Nearly 987,000 men and women from Illinois served in World War II. It was not entirely uncommon for multiple members of the same family to be serving our country at the same time. The following story about a family from a small community in southeastern Illinois is an incredible example of going “All Out for Victory”.
Nine men from the Mieure family of Sumner, Illinois served in World War II. Five of the men (Hubert, Harold, Gerald, John, Eugene) were sons of Mr. and Mrs. Garl Mieure and four (Raymond, Delbert, Leslie, George) were sons of Mr. and Mrs. Gus Mieure. The men’s fathers, Gus and Garl, were brothers.
Hubert enlisted in the Air Corps at Chanute Field and was sent to training until August of 1941. He was then transferred to Biloxi, Mississippi and served as a technical sergeant at Keesler Field. Harold and Gerald (identical twins) were first cooks with Co. L National Guards at Lawrenceville and were transferred to Camp Forrest, Tennessee in March of 1941. Harold and Gerald actually followed each other when their unit was sent to Europe and were never more than 10-15 miles apart. John enlisted in the Army Air Corps at Chanute Field in 1939. He was transferred to Hamilton Field, California, then to Fort Douglas, Utah. From there he was sent to Honolulu and ultimately served in Australia. Eugene enlisted at Chanute Field in August of 1940 and was transferred to Glendale California and served as a clerk in the Army Services head quarters.

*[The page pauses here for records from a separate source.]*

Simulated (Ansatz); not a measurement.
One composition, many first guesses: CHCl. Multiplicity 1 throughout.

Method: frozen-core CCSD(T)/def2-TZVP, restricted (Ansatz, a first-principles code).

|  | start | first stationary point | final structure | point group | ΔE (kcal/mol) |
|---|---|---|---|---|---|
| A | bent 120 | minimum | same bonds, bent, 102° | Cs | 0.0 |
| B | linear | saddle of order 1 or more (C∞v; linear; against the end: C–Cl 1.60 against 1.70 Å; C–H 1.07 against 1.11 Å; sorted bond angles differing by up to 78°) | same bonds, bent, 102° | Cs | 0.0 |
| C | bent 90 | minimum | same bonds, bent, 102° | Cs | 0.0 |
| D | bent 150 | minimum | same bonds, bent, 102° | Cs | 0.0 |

Raymond enlisted in the Marines in Chicago approximately seven years before the war began and served as a sergeant in the First Parachute Battalion. He was in China and the Philippines. Delbert enlisted in the Air Corps at Chanute Field in April of 1941. Leslie was in the Army with the Co. L Reserves and then was assigned to the 130th Infantry at Camp Forrest where his cousins, Harold and Gerald were assigned. George was in the Air Corps and was assigned to Keesler Field in Biloxi, Mississippi, where his cousin, Hubert was assigned.
All nine men returned safely to their families when the war was over.